In the first issue published Wednesday, Aug. 10, 1887, the founders – which included James, Cole and Robert Younger of the James-Younger gang – wrote what they saw as the vision of the paper.
"It shall be the untiring mission of the "MIRROR" to encourage prison literary talent and to instruct, assist, encourage, and entertain all those within our midst..."
They committed to including prison news, jokes, poetry and sketches. And the prisoners also saw themselves as providing a cautionary tale.
"...it will contain each week words of warning to the young, from the pens of those who know whereof they speak, in verification of that great scriptural truth 'the way of the transgressor is hard.'"
Now, 130 years later, the mission is still clear, and the inmates of the Minnesota Correctional Facility-Stillwater are still writing their stories.
“I didn't really understand the gravity of it until I got through the archives and was like ‘Wow,’” said the current senior editor of The Prison Mirror, who the MN Department of Corrections asked we do not identify by name. “2017, that's a long way from 1887.”
The Prison Mirror is the longest continuously running prison newspaper in the U.S. Over the decades, its contributors have covered women's suffrage and labor strikes of the early 20th Century, inmate reactions to various wars, the deadly A-Block rampage of 1975, and the first Prison Mirror computers in the 1980s.

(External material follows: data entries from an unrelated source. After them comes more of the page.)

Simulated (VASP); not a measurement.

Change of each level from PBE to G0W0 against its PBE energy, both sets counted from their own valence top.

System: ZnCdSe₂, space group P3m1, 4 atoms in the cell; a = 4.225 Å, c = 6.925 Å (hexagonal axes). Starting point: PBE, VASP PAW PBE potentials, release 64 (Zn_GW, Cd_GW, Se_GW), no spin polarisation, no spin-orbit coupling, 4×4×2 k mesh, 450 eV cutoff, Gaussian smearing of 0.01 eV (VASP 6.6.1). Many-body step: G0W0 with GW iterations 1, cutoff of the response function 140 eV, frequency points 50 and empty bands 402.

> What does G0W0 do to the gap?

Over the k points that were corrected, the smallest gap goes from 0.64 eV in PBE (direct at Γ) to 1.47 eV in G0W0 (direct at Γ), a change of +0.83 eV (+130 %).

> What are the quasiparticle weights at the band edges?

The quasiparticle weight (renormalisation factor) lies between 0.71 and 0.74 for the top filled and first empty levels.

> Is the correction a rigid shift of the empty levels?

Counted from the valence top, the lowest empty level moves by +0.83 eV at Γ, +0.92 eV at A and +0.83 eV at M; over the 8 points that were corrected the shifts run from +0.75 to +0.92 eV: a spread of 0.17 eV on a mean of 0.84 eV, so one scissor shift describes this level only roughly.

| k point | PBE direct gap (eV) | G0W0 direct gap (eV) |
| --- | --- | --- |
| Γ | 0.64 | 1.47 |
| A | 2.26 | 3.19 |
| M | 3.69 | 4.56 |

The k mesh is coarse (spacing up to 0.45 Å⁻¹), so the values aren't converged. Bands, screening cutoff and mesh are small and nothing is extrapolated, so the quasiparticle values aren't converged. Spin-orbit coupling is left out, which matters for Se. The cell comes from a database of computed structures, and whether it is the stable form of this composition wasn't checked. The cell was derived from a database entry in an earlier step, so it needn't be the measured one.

“The population who we make the paper for, they view this as their outlet to be heard and want to see things that are important to them,” said another one of the current editors of the paper.
The dynamic of an inmate-run paper in a place where they have no control is rather complex. The editors say the content starts with what interests them and the greater population of 1,600 inmates, but they walk a tight rope, not to offend any offenders and not to upset the guards or administration.
Ultimately, the warden signs off on every monthly edition.
“We allow them a certain amount of editorial freedom to discuss if we are making policy changes if that will affect them,” said Victor Wanchena, associate warden of the MCF-Stillwater. “To that end, it has to be done in a respectful and positive manner.”
The average sentence length in Stillwater is eight years, according to Wanchena. The number of inmates serving life is about 14 percent of the population.
“Ninety-six percent of all offenders get released,” said Martin Hawthorne, a vocational instructor at the prison who oversees daily operations of the paper. “So what are you going to do? You going to stick them in a cage, in a box, treat them roughly and then let them out and expect them to not return to the ways that got them incarcerated?”
As The Mirror said in its first edition and what inmates say today, it “sheds a ray of light behind those who are behind bars.”